OTTAWA—Conservative Leader Andrew Scheer demanded Bill Morneau hand in his resignation as political rivals intensified their attacks on a finance minister mired in controversy for weeks.
But Prime Minister Justin Trudeau launched a spirited defence of Morneau, accusing the Tories of engaging in baseless personal attacks that they won’t repeat outside the House of Commons for fear of being sued.
“After careful consideration, in my capacity of leader of the Opposition, I am officially calling on Bill Morneau to resign as finance minister,” Scheer said shortly before question period, where the issue dominated debate.
He advised Trudeau to fire Morneau if he refused to step aside on his own.
But the prime minister said he still has full confidence in Morneau and then went on the offense against the Opposition.
“The fabrications and the personal attacks, the slinging of mud in this place, and hiding behind parliamentary privilege, is not what Canadians expect from this place,” Trudeau said.
The push for Morneau’s departure is yet another challenge to a finance minister who’s been forced to navigate several ethics-related controversies since the summer.
In July, he proposed tax-system changes that enraged small-business owners to the point he eventually had to back off elements of his plan.
Morneau has also faced intense political pressure over how he handled his personal financial arrangements after coming to office. The questions focused on his shares in the human resources firm Morneau Shepell, which was built by his family and for which he was executive chairman until his 2015 election win.
After the controversy erupted, he sold off the remainder of his holdings in the company—worth about $21 million—and vowed to place his other substantial assets in a blind trust. Morneau donated to charity the difference between what the shares were worth at the time of the sale and their value in 2015 when he was first elected—an amount estimated at about $5 million.

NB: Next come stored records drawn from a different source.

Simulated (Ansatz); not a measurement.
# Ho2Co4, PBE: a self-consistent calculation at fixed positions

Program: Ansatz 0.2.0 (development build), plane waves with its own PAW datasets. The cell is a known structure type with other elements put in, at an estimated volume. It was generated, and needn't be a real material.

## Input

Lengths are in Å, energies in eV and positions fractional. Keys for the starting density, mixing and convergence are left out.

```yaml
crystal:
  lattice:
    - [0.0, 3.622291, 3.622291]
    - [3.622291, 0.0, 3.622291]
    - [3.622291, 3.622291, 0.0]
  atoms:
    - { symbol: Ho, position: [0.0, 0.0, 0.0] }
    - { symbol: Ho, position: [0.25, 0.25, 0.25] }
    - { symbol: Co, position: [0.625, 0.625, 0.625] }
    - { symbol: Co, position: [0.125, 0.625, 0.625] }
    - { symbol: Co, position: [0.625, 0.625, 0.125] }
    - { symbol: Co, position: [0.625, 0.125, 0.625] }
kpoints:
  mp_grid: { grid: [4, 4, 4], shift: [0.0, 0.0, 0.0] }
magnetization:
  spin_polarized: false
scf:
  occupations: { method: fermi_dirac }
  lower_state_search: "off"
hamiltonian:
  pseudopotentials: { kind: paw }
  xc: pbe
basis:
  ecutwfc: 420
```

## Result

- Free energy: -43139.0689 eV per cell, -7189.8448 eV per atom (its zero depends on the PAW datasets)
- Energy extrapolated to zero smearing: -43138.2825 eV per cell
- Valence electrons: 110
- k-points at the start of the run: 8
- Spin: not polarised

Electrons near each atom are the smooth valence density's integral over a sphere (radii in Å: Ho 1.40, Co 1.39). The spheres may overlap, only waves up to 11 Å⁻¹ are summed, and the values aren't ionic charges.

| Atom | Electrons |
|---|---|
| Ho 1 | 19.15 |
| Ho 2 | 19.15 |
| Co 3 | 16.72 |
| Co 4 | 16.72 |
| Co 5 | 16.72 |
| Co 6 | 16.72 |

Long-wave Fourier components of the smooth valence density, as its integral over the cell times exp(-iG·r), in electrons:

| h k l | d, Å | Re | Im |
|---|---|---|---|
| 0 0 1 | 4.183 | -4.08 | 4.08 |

The federal ethics commissioner also fined Morneau $200 for failing to disclose a private corporation, in which he is a director, that owns a villa in France. Morneau had disclosed ownership of the villa to Mary Dawson but, due to what his office called an administrative oversight, failed to disclose that ownership was through a corporation.
Then came conflict-of-interest allegations over proposed pension reform, spearheaded by Morneau, that opponents have alleged would bring him personal financial benefit. The federal ethics commissioner has launched a formal examination into the matter.
This week, the Tories and the New Democrats have been grilling the Liberals about his earlier, late-2015 sale of shares in Morneau Shepell—a transaction that took place ahead of a tax change announcement.
During Monday’s question period, Conservative MP Pierre Poilievre claimed Morneau’s December 2015 announcement, which unveiled the government’s plan raise income taxes on the highest earners, caused the entire stock market to drop—including the value of Morneau Shepell shares.
Poilievre said 680,000 shares in the company were sold off roughly a week earlier in a move that saved the owner half a million dollars.
On Dec. 7, 2015, the day of Morneau’s tax-change announcement, the Toronto stock index fell 2.4 per cent for its single weakest day of the quarter. Oil prices fell by about five per cent, which one bank economist said may have been responsible for much of the weakness in the market.
Nevertheless, the Conservatives have been repeatedly asking Morneau all week if he was the person who sold those Morneau Shepell shares.
Morneau initially sidestepped those questions, but on Wednesday he acknowledged he did sell off some shares shortly after coming into office in the fall of 2015. He did not provide specifics on the timing of the sale nor how many shares were involved.
On Monday, Poilievre went so far as to suggest that Morneau used his inside knowledge as a minister to benefit himself financially, telling the Commons that “it is actually the responsibility of government to ensure that no minister ever uses inside knowledge to benefit from transactions on the stock market.”
Morneau called that insinuation “absurd” and threatened Tuesday to sue the Conservatives. He dared the Tories to repeat their suggestion outside the House and away from the shield of parliamentary privilege, which gives MPs legal protection from libel and defamation laws.
And again on Wednesday, Morneau and Trudeau took turns challenging the Tories to utter the insinuation outside the House.
“If the member opposite has an allegation, if he wants to say something, he should say what he means,” Morneau said in a response to a question from Scheer.
“He should say it here, he should say it now, he should stand up and say it—and then he should go out into the foyer and say it again.”
The Conservatives, meanwhile, added a new argument to their charge that Morneau personally benefited from the tax announcement, pointing out that it prompted some market analysts to encourage wealthier shareholders to sell off some their stock before the changes came into effect on Jan. 1, 2016.
“The members of the opposition cannot even keep their story straight in their attacks,” scoffed Trudeau.
“For weeks they demanded that the finance minister sell his shares. Now, they are saying that he should not have sold his shares. They are all over the place in their attacks, because that is just what they do.”